Spatial architecture platforms In 1992, "spatial machines" were suggested as an approach to parallel computation. In 2013, a programming standard was proposed for "spatial computing". Computer scientists at
ETH Zurich have proposed a "spatial computer" model for energy-efficient parallel computation. AMD describe
AMD XDNA as a "spatial dataflow NPU architecture".
ASICs, fully custom hardware accelerator designs, are the most common form in which spatial architectures have been developed. This is mainly because ASICs mesh well with the efficiency design goals of spatial architectures.
FPGAs can be seen as fine-grained and highly flexible spatial architectures. The same applies to
CGRAs. However, both are not limited to following the spatial architecture paradigm, as they may, for example, be
reconfigured to run most arbitrary tasks. Therefore, they should only be considered a spatial architecture when set up to operate as one. In fact, several spatial architecture designs have been developed for deployment on FPGAs.
Systolic arrays are a form of spatial architecture, in that they employ a mesh of computing nodes with a programmable interconnect, allowing computations to unfold while data moves in lock-step from node to node. The computational flow graph of systolic arrays naturally aligns with the pfors of spatial architecture mappings.
Asynchronous arrays of simple processors are a precursor of spatial architectures following the
MIMD paradigm and targeted towards
digital signal processing workloads.
Dataflow architectures are also a forerunner of spatial architectures as a
general-purpose approach to exploit parallelism across several functional units. They run a
program by starting each computations as soon as its data dependencies are satisfied and the required hardware is available. Spatial architectures simplified this concept by targeting specific kernels. Rather than driving execution based on data readiness, they statically use the kernel's data dependencies to define the whole architecture's dataflow prior to execution through a mapping.

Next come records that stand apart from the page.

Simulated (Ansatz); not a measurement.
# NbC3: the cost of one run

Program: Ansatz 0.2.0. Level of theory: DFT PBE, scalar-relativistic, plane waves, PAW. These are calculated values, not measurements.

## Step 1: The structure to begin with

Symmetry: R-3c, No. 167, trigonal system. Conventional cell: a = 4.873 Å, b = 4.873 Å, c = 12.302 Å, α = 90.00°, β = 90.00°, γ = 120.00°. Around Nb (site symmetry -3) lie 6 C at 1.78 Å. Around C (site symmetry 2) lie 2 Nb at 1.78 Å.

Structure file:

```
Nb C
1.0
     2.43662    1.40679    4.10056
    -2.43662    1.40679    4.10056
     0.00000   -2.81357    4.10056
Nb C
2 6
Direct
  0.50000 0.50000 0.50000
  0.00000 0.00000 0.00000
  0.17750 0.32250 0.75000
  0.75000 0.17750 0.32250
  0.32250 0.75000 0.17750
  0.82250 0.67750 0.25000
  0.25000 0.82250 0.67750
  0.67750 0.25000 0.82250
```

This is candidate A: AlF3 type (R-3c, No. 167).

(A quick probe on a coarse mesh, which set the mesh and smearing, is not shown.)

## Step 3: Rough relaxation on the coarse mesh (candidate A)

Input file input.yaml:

Not spatial architectures Digital signal processors are highly specialized processors with custom datapaths to perform many arithmetic operations quickly, concurrently, and repeatedly on a series of data samples. Despite commonalities in target kernels, a single digital signal processor is not a spatial architecture, lacking its inherent spatial parallelism over an array of processing elements. Nonetheless, digital signal processors can be found in FPGAs and CGRAs, where they could be part of a there-instantiated, larger, spatial architecture design.
Tensor Core present in
Nvidia GPUs since the Volta series, while accelerating matrix multiplication, do not classify as spatial architectures either, as they are hardwired functional units that do not expose spatial features by themselves. Again, a
streaming multiprocessor, containing multiple tensor cores, is not a spatial architecture, but an instance of
SIMT, due to its control being shared across several GPU threads.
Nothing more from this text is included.